I think part of the problem of Jenny, Juno is that the two lead actors (Park Min-ji, Kim Hye-sung) don't just look super-young, they also play super-young. There's something mildly depressing about seeing a ditzy, expectant teenage girl lying on a bed piled high with stuffed animals and personalized throw pillows. The young couple's single concession to impending parenthood consist of standing outside a Lamaze class to glean instructions from the other side of a glass window. Evidently, it's enough to simply watch what's happening once to master the technique. Who knew it was this easy?

Everyone knows it's not. Which is what made the American-made Juno (similar title, similar plot, completely different attitude) so engaging. The title character of this latter movie had to struggle with physical discomforts, savage ostracism, and some painful choices that have to do with being a teen mom. That Juno managed to extract a happy ending from a complicated reality; this one includes a chaste fantasy wedding that made me want to cry like a baby. And then puke. Apparently, Jenny, Juno causes morning sickness!

Sunday, January 12, 2014

Punch: Family Drama Just for Kicks

I'm predisposed to like a coming-of-age movie like Lee Han's Punch. Wan-deuk's father (Park Su-young) is a hunchbacked dwarf who likes to dance; his uncle (Kim Young-jae), a man-child who acts like a 10-year-old; his mother (Jasmine), a Filipino waitress with self-esteem issues; his homeroom teacher (Kim Yun-seok), a tough-love, community activist with a drinking problem. Growing up poor, or at best financially challenged, I too was surrounded by my own quirky extended family who, though not as colorful on the surface, were actually weird enough in their own ways for the circus-realist Punch to resonate with me on a very personal level. So much so that I'm now sitting here wondering if I'd be happier -- or at least more grounded -- today as an adult if someone had encouraged me to take martial arts to get out all my teenage frustrations when I too was 17. You could say that's why my father got me to join the Northwood High wrestling team when I was a sophomore but I didn't want to grapple so much as strike. I think, like Wan-deuk (Yoo Ah-in), I would've found greater satisfaction in kickboxing as a way to channel the rage that comes with feeling like an oddball -- Correction: Of being an oddball -- at a time when conformity is at its most crushing.

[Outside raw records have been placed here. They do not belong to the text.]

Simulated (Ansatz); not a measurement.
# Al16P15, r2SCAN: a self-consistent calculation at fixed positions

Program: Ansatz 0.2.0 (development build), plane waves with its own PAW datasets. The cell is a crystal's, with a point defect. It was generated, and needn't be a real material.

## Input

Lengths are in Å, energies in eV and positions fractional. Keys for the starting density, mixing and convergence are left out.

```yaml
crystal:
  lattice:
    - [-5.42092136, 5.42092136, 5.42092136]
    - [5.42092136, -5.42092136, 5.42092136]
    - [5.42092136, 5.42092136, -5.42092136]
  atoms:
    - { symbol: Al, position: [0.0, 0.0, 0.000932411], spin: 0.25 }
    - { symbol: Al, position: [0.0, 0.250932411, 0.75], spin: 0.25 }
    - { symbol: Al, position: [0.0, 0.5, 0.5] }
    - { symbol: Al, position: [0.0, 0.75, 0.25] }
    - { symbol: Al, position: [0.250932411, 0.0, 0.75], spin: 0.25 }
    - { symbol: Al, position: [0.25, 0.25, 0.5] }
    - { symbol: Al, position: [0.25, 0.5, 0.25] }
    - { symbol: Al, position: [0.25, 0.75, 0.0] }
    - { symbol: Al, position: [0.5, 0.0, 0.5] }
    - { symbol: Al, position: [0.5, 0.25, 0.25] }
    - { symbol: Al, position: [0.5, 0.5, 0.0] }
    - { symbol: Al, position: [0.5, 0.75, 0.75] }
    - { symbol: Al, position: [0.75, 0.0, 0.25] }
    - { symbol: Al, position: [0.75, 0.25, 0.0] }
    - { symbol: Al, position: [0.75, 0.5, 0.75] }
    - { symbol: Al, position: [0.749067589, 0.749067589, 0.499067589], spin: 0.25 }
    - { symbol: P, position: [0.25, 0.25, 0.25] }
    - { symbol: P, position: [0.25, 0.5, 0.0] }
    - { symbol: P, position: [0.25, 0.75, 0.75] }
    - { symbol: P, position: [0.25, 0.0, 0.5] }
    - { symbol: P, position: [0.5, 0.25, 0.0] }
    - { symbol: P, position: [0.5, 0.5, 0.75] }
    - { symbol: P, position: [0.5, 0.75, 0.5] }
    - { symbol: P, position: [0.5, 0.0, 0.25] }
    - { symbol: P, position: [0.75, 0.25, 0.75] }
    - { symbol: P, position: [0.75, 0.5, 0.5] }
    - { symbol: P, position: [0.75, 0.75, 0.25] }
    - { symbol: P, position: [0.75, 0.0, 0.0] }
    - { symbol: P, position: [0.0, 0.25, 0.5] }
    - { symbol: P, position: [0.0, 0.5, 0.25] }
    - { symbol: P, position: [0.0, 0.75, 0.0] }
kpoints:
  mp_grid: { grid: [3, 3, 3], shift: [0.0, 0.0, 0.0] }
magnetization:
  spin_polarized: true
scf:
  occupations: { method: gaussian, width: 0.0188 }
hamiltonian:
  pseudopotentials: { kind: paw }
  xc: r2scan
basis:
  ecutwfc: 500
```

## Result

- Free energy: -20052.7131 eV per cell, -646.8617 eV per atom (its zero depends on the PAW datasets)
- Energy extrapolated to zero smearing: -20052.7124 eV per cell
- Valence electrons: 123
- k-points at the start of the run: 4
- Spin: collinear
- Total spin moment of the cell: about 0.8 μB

Playing the central soul-searcher, Yoo does a great job conveying his character's bewilderment at the inconsistencies of the grown-up world while discovering his own insistence to take a path not entirely delineated by those around him. (Which isn't to say he's above accepting a little guidance on occasion.) Alternately tremulous and slack-jawed, his every-teen isn't smarter than his elders; he's just electrically aware of each individualized reality. It's as if Lee and his screenwriter Kim Dong-woo aren't waxing nostalgic about adolescence as "the time before hypocrisy" so much as they're acknowledging it as an earlier time as violently chaotic as adulthood. It's an awareness available to re-experience at any time. I left Punch reconnected to mine.

Saturday, January 4, 2014

The Righteous Thief: Robin Hood Has a Family

Steal from the rich. Give to the poor. That's the modus operandi of one exceedingly popular folk hero who has manifested in various forms across various cultures. In England, they called him Robin Hood; in Germany, Schinderhannes; in Korea, Hong Gil-dong. In The Righteous Thief, Jeong Yong-ki's reboot of the People's Criminal, the man (Lee Beom-su) redistributing the wealth is a latter day descendant -- 18 generations removed -- who teaches piano and courts fellow faculty (Lee Si-young) at the local high school during the day then wears black tights, scales buildings and inhales helium to rob shady millionaires at night. Lately, he's developed an obsession with one evil mogul (Kim Su-ro), an absurdly rich businessman who's developed a somewhat fetishistic obsession himself with superhero paraphernalia.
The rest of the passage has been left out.